The reason for the title "Cascading content" is because as this technique is applied in more and more related articles, a cascading pattern emerges. For example, the article Philosophy may pull material from Ethics which may pull material from Meta-ethics, and so on.

Sometimes we don't want to transclude an article's lead section of an article, but rather a body section of the article. For example, maybe we have an article with a section about the history of metaphysics and we want to transclude the History section of the article Metaphysics, rather than the lead section. For such cases, the template {{extract}} has a second parameter where we may specify the title of the section that we want to transclude, like so: {{Extract|Metaphysics|History}}

Technical considerations[edit]

Unwanted elements[edit]

Sometimes the article whose lead section we want to transclude is preceded by templates like {{other uses}} that are irrelevant in the transcluding section, or by infoboxes or images that for some reason or another, we don't want to transclude. In such cases, we can wrap the content that we do want to transclude with the tags <section begin=intro /> y <section end=intro /> and the template {{extract}} will transclude the content within the tags, rather than the full lead section.

Self links[edit]

When an article links to itself, the link is shown in bold rather than blue (for example this is a link to this very page). This feature of the software can become undesirable when we transclude a lead section that contains a link to the transcluding article. For example, the lead section of the article Ethics may contain a link to Philosophy, so if we transclude it, the link will be shown in bold. This problem can be avoided through redirects. For example, if the article Ethics links to Philosophic instead of Philosophy, the link will be shown blue, even if it redirects to Philosophy. This annoying issue may receive a technical fix in the future if this technique becomes widespread.

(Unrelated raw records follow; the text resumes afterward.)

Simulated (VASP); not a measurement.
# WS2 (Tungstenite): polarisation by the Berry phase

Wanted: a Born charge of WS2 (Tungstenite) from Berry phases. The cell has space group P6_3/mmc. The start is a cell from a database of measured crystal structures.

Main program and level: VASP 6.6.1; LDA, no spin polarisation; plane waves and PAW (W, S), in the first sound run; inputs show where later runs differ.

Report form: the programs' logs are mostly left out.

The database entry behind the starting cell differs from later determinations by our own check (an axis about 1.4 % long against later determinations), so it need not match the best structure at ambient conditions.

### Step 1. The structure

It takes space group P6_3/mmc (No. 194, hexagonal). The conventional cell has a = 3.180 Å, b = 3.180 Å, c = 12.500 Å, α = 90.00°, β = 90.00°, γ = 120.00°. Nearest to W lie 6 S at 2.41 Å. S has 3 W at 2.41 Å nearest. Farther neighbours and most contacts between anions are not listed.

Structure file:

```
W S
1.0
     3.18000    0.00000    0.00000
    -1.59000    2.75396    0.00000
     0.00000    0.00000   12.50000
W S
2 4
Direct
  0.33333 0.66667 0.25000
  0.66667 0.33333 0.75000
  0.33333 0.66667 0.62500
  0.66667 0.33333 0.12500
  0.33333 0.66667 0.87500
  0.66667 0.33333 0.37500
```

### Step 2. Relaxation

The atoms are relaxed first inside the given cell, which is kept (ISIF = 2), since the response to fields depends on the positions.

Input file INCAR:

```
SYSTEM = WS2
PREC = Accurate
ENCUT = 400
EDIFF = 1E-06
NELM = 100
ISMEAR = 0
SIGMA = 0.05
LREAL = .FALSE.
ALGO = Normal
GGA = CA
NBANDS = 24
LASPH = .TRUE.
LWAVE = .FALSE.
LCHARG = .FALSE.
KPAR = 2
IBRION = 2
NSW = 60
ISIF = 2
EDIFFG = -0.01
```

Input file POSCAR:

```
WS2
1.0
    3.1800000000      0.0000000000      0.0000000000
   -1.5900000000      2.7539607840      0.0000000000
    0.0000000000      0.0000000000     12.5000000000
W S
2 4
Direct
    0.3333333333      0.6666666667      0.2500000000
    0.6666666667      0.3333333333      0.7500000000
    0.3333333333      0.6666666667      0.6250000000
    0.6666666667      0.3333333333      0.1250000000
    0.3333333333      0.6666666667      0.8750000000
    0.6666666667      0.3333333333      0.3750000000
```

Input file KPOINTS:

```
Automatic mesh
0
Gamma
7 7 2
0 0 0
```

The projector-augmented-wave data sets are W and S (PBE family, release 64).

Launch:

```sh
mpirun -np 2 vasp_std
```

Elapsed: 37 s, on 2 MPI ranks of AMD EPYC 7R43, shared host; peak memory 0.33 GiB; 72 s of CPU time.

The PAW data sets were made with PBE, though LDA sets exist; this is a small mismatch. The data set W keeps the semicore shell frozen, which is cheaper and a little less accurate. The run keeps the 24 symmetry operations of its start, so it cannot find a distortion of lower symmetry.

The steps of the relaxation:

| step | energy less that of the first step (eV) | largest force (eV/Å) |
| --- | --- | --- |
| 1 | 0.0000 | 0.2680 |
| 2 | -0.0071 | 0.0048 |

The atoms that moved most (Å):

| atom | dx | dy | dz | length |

Sometimes a reference in the transcluded article has the same name as another reference in the transcluding article. This may cause a reference name conflict and error. To solve this, simply rename one of the references.

In other cases, the body of the reference may be in some other part of the transcluded article, and the lead section may only be citing it, in which case the transcluding article will show an "unknown reference" error. To solve this, simply move the body of the reference to the section to be transcluded. If the original article from which you are transcluding consistently uses list-defined references (all reference citations are collected at the bottom of the article), the reference material should be left where it is in that article, and a copy of the reference citation put into the references section of the transcluding article.